I honestly have no idea where to even begin with this question:
Let $f: [0,1]\rightarrow \mathbb{R}$ be bounded and Lebesgue measurable. Suppose that for every $0\leq a<b\leq 1$, we have
$$ \int_a^b f(x)\ \mathsf dx=0. $$
Prove that $f=0$ almost everywhere.
On
Denote $$F(t) = \int_0^t f(x)\,dx \quad 0\le t\le 1.$$
From the condition $F(t)=0$ for any $t\in[0,1]$. Since $F'(t)=f(t)$ a. e., then $f(t) = 0$ a. e.
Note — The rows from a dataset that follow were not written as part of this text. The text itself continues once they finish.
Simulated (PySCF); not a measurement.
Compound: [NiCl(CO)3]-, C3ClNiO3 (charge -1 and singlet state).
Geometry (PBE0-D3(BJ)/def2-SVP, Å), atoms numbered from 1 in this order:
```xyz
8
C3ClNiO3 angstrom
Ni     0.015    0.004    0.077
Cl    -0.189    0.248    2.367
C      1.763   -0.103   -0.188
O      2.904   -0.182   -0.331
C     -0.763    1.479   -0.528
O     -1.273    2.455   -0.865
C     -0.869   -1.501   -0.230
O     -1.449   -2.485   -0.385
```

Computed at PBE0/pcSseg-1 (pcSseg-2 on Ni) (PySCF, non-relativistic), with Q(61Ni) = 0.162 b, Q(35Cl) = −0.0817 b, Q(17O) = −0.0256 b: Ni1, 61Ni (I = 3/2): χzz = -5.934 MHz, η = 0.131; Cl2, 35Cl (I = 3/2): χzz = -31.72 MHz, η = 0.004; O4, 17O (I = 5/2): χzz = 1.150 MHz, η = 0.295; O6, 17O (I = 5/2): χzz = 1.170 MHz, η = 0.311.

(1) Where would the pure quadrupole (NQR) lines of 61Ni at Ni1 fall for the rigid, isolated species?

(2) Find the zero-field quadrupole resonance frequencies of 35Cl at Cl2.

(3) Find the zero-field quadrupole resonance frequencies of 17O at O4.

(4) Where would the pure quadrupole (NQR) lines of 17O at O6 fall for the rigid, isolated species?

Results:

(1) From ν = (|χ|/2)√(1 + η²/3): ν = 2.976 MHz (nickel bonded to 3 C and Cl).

WLOG $f$ is borel measurable, otherwise replace $f$ with a borel measurable function that equals $f$ almost everywhere. The hypotheses state that $\int f 1_A = 0$ for all intervals $A$. Note that these intervals form a $\pi$-system that generate the borel $\sigma$-algebra. Consider the set of functions for which $\int f g = 0$. It is clearly a vector space, contains the constant function $1$, and if $g_n$ increases to a bounded $g$, then by dominated convergence $\int f g_n \to \int fg$. It follows by the monotone class theorem that $\int f g = 0$ for all bounded borel measurable $g$. Take $g=f$ to conclude that $f=0$ a.e.